Rather than teach a course that focuses purely on the “how” of machine learning, like Creative Applications of Deep Learning does, I wanted to also include a critical component to guide students through the questions they should be asking as they learn and employ these tools. I also wanted students to understand how these tools and algorithms came to be in today’s society, so that they knew better what questions to ask when they were using them. It became clear early on that cultural appropriation was a central theme across most generative arts practices. I say this because machine learning requires large amounts of data which tend to come from existing corpora of creative content, such as flickr archives, or instagram collections. What does it mean when an algorithm owned by Google or Microsoft is capable of recreating any artistic content? What of the artist, then? And what happens when the tools for creation are placed in the hands of someone who generates from this algorithm content of another culture? These were some of the questions we wrestled with while collecting data for our algorithms and working with off-the-shelf algorithms already trained on large archives.

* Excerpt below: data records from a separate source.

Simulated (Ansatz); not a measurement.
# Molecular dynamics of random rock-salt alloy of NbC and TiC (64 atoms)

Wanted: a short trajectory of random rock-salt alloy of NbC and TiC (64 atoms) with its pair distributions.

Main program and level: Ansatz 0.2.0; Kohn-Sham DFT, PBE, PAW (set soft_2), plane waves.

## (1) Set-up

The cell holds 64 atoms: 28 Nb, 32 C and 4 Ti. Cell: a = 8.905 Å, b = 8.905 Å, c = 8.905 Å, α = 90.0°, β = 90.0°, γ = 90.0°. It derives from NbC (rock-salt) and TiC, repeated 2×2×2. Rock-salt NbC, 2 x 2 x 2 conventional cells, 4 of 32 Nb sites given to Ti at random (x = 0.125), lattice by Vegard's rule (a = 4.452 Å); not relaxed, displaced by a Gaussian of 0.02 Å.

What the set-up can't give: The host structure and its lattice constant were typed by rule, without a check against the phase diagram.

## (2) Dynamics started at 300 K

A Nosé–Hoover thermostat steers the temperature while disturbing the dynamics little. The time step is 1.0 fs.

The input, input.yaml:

I have made most of the lecture content available freely online on youtube.com. The lecture slides are also linked in the video descriptions, and the end of each lecture has information on the homework. Not shown are the discussion sessions and homework presentations where the students presented and engaged with the content through their own voice. As well, any interaction with the students during the lectures was edited out to protect their identity. Lastly, the guest lecturer, Holly Grimm, a Diné (Navajo) artist based in Santa Fe, New Mexico working with Machine Learning practices is also not shown in this series.